Who is Reuel Marc Gerecht and why is he full of it?

In an op-ed in today’s New York Times, Reuel Marc Gerecht of the American Enterprise Institute claims that “An Iraq War Won’t Destabilize the Mideast.” He argues that Hosni Mubarak of Egypt has so thoroughly co-opted religious leaders that there is no threat to from raging mobs in the street angry over American bellicosity. And Saudi Arabia is sound as a pound, too. The maligned Shi’ites of the eastern provinces “aren’t going to riot on behalf of Saddam Hussein, who has brutally oppressed his own Shiite majority.” Tellingly, though:

“Saudi militancy is mainly financial and expressed through proxies. The Saudis held a telethon to support Palestinian militants. They spend millions of dollars to support organizations that spread hatred of the United States and Israel. Yet they have not once rioted in significant numbers for the Palestinians or against the royal family’s American protectors. This is as true for the fundamentalist heartland in the Najd region as it is for the more cosmopolitan Hijaz. Remember, Osama bin Laden stands out among both rich and poor because he is a Saudi who actually did something himself.”

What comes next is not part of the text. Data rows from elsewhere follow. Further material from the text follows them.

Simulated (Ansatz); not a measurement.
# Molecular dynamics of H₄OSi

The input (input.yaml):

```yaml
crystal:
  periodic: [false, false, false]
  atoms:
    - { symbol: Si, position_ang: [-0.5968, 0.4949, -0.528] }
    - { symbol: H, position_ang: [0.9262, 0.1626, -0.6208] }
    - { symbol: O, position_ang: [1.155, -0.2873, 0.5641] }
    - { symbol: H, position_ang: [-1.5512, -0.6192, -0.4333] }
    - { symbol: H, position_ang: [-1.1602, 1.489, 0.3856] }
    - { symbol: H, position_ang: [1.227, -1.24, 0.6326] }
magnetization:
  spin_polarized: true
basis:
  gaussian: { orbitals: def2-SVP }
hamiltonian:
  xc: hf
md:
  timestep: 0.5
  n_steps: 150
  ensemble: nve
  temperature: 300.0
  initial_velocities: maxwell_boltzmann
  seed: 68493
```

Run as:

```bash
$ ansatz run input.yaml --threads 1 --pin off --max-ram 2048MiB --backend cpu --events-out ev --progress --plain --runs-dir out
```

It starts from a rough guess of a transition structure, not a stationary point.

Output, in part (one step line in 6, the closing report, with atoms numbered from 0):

This is supposed to reassure me? Forgive me my skepticism. While the House of Saud may not fall to Islamists in the wake of a U.S. invasion of Iraq, I infer from Gerecht’s statement that militants and financiers will step up their efforts to fund people like bin Laden. That makes me feel so much better, thanks. And just because Saddam has oppressed his Shi’ite minority, that doesn’t mean the United States will be seen in a favorable light. While the Saudi Shi’ites may not like Saddam, they like America even less.
He then goes on to reassure his readers that Turkey and Jordan aren’t in threat of revolution from angry Islamists. Well, who the hell thought they were? I mean, this is a strawman argument if there ever was one.
Left out of this mix is Pakistan, which in my opinion is the closest to falling to Islamists of any of the United States’ allies in its war on whoever the hell pisses it off next. President Pervez Musharraf’s candidate for prime minister, Zafarullah Khan Jamali of Baluchistan province, won in Paliament by a one-vote whisker in a contest in which the rigging was only thinly disguised. And radical Islamist candidates won big in October’s parliamentary elections. The country is ready to fall at any moment — and they’ve got nukes.
Gerecht’s column is no doubt part of a public relations campaign to reassure people here and abroad that things are under control. But his attempts are undermined, for me, by his ties to the American Enterprise Institute, a noted right-wing think tank peopled with with conservative cognoscenti with deep ties to the Bush Administration. Lynne Cheney, the veep’s wife, is one of its scholars, along with Robert Bork, Newt Gingrich, Jean Kirkpatrick and (drum roll, please) Richard Perle, the bombastic hawk who’s been itching to invade Iraq since before Bush ever got into office.
War is never anything but unsettling and destabilizing. And certainly don’t believe a new war with Iraq will leave the sands of the Middle East undisturbed.